In the bad old days, when an employee felt unfairly treated by their employer, they’d simply launch an employment tribunal claim. There was no fee and largely no risk to the employee. It was easy. Probably a bit too easy. Employers would have to incur time, cost and energy in defending the claim, irrespective of whether it had any merits.
These days, employees can no longer do that. Instead, employees have to try to resolve their disputes via the ACAS Early Conciliation Scheme.
The aim is to help to resolve a dispute as soon as possible without the need for employment tribunal proceedings.
Instead of issuing tribunal proceedings, an aggrieved employee will now have to complete a form on the ACAS website.
Within a couple of days, they will receive a call from ACAS, who will discuss the case with the employee. Details will be passed to an impartial conciliator who will liaise between the parties and try to find a solution.
The scheme will apply to most types of claim, including
- Unfair Dismissal
- Breach of Contract
Prospective claimants will still be able to start legal proceedings but only after ACAS has issued a certificate saying that the parties have first tried to resolve the dispute via the conciliation scheme.
How does it affect time limits
Usually, tribunal claims must be started within 3 months. This is known as the limitation period.
However, when a claim is submitted for ACAS conciliation, the clock stops. It only starts running again when ACAS issues the certificate confirming that the parties have attempted conciliation.
This means that the limitation period will be 3 months plus the length of time it takes to conclude conciliation.
- Many disputes will be resolved without the expense, anxiety and time that would be incurred in an Employment Tribunal.

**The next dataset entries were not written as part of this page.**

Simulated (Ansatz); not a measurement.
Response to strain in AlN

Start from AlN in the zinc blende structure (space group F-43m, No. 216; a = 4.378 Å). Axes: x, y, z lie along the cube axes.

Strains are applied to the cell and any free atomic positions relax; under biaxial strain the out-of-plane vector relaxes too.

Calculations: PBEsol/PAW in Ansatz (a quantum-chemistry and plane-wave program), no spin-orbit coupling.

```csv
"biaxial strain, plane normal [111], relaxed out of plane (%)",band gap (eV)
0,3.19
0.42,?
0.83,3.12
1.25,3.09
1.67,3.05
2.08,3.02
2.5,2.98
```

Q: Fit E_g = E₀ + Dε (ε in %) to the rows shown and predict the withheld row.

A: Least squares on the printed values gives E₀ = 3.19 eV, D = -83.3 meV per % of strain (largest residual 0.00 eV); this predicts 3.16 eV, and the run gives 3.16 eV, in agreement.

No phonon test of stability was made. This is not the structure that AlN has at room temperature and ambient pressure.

- It’s confidential – provided it’s resolved, you will avoid the bad publicity that often accompanies a tribunal claim.
- It’s free.
Will you still need legal advice?
The process is relatively straightforward. ACAS conciliators will help both sides to understand the legal framework and what they can expect if the case goes to a tribunal.
However, ACAS won’t give legal advice. They won’t assess the case and advise on its merits. If you’re involved in an ACAS conciliation, you may want to speak to an employment law solicitor to help you to determine the risks to your business and to advise you on what level of settlement may be appropriate.